View Full Version : Tow vehicle/trailer questions
05-13-2007, 08:47 PM
Few trailering issues that might be truck, might be trailer, might be both.
My boat is a 23' Fish Nautique (inboard center console). I've never had it on scales, but internet literature I've read puts it at 4800lbs empty, so I figure it at a MAX of 6,000lbs all loaded up.
Trailer is a 2004 tandem torsion axle aluminum trailer with no brakes and a standard 2" coupler (same deal that's on my 19' boat trailer?) The trailer was supposedly custom made for the boat, who knows whether that's true.
The truck is a 1995 Suburban with a 350 TBI engine, 4L60E tranny, 3 inches of lift, 33" tires, class 3 receiver hitch.
The truck sags in the rear as it is, without a boat...put the boat on there and I feel like if I hit a bump just right I'll ride a wheelie. The truck's brakes suck as it is, put the boat on there and I feel like I'm waiting to rear-end people, so I end up driving 500yds behind people. The engine might be getting worn out because it sure doesn't seem as peppy as it used to (it's got 180,000 miles on it) but I don't imagine any truck likes having 6,000lbs of boat behind it, so I'm chalking the sluggishness up to that and not really counting it as a problem.

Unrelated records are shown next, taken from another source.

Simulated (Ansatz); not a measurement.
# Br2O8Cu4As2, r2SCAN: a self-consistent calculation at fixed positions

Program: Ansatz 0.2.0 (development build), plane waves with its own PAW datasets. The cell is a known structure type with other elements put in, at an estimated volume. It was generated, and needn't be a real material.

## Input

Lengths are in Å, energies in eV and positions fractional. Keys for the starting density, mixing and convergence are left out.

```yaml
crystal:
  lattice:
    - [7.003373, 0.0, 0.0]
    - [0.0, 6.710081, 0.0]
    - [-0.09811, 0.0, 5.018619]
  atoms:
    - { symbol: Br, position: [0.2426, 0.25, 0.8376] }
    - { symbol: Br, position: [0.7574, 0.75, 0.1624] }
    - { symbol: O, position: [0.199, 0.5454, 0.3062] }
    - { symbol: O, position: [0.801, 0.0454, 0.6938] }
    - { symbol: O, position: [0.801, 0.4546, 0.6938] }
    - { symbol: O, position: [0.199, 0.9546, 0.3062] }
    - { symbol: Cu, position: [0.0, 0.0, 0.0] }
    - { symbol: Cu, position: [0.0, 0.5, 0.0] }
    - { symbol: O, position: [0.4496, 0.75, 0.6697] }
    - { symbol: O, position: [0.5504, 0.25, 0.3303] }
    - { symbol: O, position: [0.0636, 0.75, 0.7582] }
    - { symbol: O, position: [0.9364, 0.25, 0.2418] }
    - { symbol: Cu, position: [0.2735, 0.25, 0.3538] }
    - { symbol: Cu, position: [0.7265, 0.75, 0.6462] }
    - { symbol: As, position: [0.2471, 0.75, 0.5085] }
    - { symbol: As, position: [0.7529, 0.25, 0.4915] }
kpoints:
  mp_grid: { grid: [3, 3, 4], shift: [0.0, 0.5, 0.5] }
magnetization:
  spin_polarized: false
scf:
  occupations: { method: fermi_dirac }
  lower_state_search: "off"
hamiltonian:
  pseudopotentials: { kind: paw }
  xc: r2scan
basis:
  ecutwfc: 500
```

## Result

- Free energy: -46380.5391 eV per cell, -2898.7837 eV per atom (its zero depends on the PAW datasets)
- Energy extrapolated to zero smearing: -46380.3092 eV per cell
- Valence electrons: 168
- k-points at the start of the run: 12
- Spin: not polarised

So, would adding trailer brakes fix my braking issues? I know a boat of this size should definitely have brakes, but until three weeks ago I only had to trailer .02 miles, if at all, to put the boat in the water...usually it just slept in the water. Now that's changed and the shortest trip is 15 minutes and I'll be towing her next weekend 3.5 hours. Full-size Chevy's of that era are known for having crappy brakes, and I've never had a boat trailer with brakes, so I don't know how much they help. Since I'm pretty sure I need to get em, what brand, what style, etc. As for the the sagging stance, it does that with or w/out the boat, so I'm stopping by a spring shop one day after work this week to talk about it with them, but my question here is whether or not there may be too much tongue weight, and if so, how do I decide how far back to the move the boat (I probably only have 6" of adjustment aft before the winch post hits a crossbeam).
Thanks for any help.
05-14-2007, 10:31 AM
That load is WAY too heavy to not have trailer brakes... I would recommend 3 things.
1. Get disc brakes installed on at least one of the axles.
2. Put air shocks on the truck.
3. If possible change out leaf spring size on truck to a beefier set.
I'm pretty sure you are also illegal. Any trailer over 3000lbs is required to have brakes.
Tounge weight should be about 10% of actual trailer/boat/load groos weight, depending on hitch set up max allowable tounge weight. Should be a Class 3 frame mounted hitch, 10000lbs towing, 1000lbs max tounge weight. The key to towing is having the trailer carry most of the weight and just enough tounge weight to stop the trailer from fish tailing at speed.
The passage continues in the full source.